Sherbaz Mazari’s journey to disillusionment begins as early as 1948, after the creation of Pakistan. Hopes were running high and he was eager to serve his country when he took a group of tribesmen to fight for the liberation of Kashmir. An idealistic young scion of a Baloch tribe, he had an interest in politics and national events at an early age. Hearing stories of the Maharajah’s unlawful treaty granting the state to India and the oppression of Kashmiri Muslims, he gathered volunteers from the Mazari tribe and rode on horseback to the border of Kashmir to join the rebels, some of whom were supported by the Pakistan government.
Upon their arrival, they were refused entrance by the Pakistani army. He remembered, “It was here that I received the bitter news of the true state of affairs in Kashmir.” The rebels, much to the embarrassment of the Pakistani government, indulged in so much rapine and plunder that they even turned the Kashmiri Muslims against them. The soldiers at the border, assuming that Mazari’s tribesmen wanted to join the plunder, turned them away. Seeing what the liberation of Kashmir had become, Mazari returned to his village, disillusioned and disheartened.

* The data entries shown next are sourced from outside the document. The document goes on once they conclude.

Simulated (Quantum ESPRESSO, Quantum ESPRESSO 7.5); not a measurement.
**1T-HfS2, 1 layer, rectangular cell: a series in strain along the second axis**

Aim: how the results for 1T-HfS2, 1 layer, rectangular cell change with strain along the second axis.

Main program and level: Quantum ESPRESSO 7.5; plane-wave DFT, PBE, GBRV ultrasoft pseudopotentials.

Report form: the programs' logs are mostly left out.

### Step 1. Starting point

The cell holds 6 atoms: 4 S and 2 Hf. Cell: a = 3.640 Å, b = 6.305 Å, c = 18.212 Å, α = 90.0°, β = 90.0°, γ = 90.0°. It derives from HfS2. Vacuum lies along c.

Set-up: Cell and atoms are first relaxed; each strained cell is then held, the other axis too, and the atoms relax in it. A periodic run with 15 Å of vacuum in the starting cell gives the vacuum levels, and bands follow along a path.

His foray into Kashmir was short lived, unlike his long-standing struggle against the major forces that contributed towards Pakistan’s disintegration. Mazari’s memoir A Journey to Disillusionment pulls us into major events in Pakistan’s history through his active involvement in the struggle for democracy and his position as an astute judge of the political game and its major players.  The memoir is rich with detail on all the intrigues behind each shift in power. Using passages from old articles, direct quotes from major commentators and political figures and even documents obtained from intelligence reports, Mazari provides a candid account of the creation of Bangladesh, the many wars with India and the later conflict in Afghanistan. At the heart of all this is the story of another ongoing colonization in Mazari’s home province of Balochistan, comparable to the tragic situation that led to the separation of East Pakistan.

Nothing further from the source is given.